I'm looking to encrypt files using secure hashing and encryption algorithms in Python. Having used bcrypt in the past, I decided to use it for my passphrase calculator, then pass the output through SHA256 in order to get my 32 bytes of data, then use that with AES to encrypt/decrypt a file:
#!/usr/bin/env python
from argparse import ArgumentParser
from bcrypt import gensalt, hashpw
from Crypto.Cipher import AES
from hashlib import sha256
import os, struct, sys
def main():
parser = ArgumentParser(description = "Encrypts or decrypts a file using " +
"bcrypt for the password and triple AES for file encryption.")
parser.add_argument('-p', '--passphrase', required = True,
help = "The passphrase to use for encryption.")
parser.add_argument('-i', '--input', required = True,
help = "The input file for encryption / decryption.")
parser.add_argument('-o', '--output', required = True,
help = "The output file for encryption / decryption.")
parser.add_argument('-r', '--rounds', default = 10,
help = "The number of bcrypt rounds to use.")
parser.add_argument('-s', '--salt', default = None,
help = "The salt to use with bcrypt in decryption.")
parser.add_argument('operation', choices = ('encrypt', 'decrypt'),
help = "The operation to apply, whether to encrypt or decrypt data.")
parameters = parser.parse_args()
if parameters.operation == 'encrypt':
encrypt(parameters.input, parameters.output, parameters.passphrase,
parameters.rounds)
elif parameters.operation == 'decrypt':
decrypt(parameters.input, parameters.output, parameters.passphrase,
parameters.salt)
def encrypt(input_file, output_file, passphrase, rounds):
bcrypt_salt = gensalt(rounds)
bcrypt_passphrase = hashpw(passphrase, bcrypt_salt)
passphrase_hash = sha256(bcrypt_passphrase).digest()
print "Salt: %s" % (bcrypt_salt, )
iv = os.urandom(16)
cipher = AES.new(passphrase_hash, AES.MODE_CBC, iv)
with open(input_file, 'rb') as infile:
infile.seek(0, 2)
input_size = infile.tell()
infile.seek(0)
with open(output_file, 'wb') as outfile:
outfile.write(struct.pack('<Q', input_size))
outfile.write(iv)
while True:
chunk = infile.read(64 * 1024)
if len(chunk) == 0:
break
elif len(chunk) % 16 != 0:
chunk += ' ' * (16 - len(chunk) % 16)
outfile.write(cipher.encrypt(chunk))
return bcrypt_salt
def decrypt(input_file, output_file, passphrase, salt):
print "Salt: %s" % (salt,)
bcrypt_passphrase = hashpw(passphrase, salt)

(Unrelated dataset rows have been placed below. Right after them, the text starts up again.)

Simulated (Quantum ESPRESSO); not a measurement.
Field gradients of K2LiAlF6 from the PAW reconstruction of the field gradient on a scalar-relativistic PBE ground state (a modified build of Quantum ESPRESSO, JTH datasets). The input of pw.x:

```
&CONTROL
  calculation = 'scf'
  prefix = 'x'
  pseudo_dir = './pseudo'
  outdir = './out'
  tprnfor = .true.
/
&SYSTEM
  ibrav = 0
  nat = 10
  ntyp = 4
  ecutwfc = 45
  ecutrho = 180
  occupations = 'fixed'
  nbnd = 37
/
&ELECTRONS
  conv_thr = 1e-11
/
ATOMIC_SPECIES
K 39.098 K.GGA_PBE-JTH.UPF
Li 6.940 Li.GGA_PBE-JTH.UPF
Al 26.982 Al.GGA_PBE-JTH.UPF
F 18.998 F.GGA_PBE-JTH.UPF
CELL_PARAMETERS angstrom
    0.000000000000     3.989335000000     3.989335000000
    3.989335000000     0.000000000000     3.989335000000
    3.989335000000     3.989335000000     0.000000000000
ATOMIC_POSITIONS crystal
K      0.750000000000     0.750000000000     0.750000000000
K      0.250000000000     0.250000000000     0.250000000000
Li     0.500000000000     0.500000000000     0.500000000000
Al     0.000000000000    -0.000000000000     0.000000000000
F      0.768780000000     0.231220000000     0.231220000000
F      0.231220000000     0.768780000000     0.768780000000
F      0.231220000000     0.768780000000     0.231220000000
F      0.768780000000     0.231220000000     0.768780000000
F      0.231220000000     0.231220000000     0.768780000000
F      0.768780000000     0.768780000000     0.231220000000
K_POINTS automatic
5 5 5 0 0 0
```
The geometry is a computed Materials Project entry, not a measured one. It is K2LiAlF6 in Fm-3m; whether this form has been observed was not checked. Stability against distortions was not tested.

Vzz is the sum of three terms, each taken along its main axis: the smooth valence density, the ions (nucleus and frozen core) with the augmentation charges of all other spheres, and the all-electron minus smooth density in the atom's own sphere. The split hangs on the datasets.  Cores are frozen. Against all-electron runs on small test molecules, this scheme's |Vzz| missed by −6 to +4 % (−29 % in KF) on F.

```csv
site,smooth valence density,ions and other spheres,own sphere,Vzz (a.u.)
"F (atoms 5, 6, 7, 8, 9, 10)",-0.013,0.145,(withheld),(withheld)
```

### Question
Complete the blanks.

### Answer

passphrase_hash = sha256(bcrypt_passphrase).digest()
with open(input_file, 'rb') as infile:
input_size = struct.unpack('<Q', infile.read(struct.calcsize('Q')))[0]
iv = infile.read(16)
cipher = AES.new(passphrase_hash, AES.MODE_CBC, iv)
with open(output_file, 'wb') as outfile:
while True:
chunk = infile.read(64 * 1024)
if len(chunk) == 0:
break
outfile.write(cipher.decrypt(chunk))
outfile.truncate(input_size)
if __name__ == "__main__":
main()
What are the possible weak points of an implementation like this?
What I have determined is that it would be easy for an attacker to determine the original file size, however that doesn't reveal much about the file. SHA-256 isn't the best hashing algorithm in the world, but wrapping a bcrypt password would lead me to believe that all threats would be mitigated there. Due to bcrypt's ability to increase in security over time by adding more rounds to the algorithm, it seems like a pretty safe bet to use bcrypt for now.
Are there any gaping holes in this implementation? I'm not a cryptographer, but I do know the basics and purposes of each of the three algorithms being used here.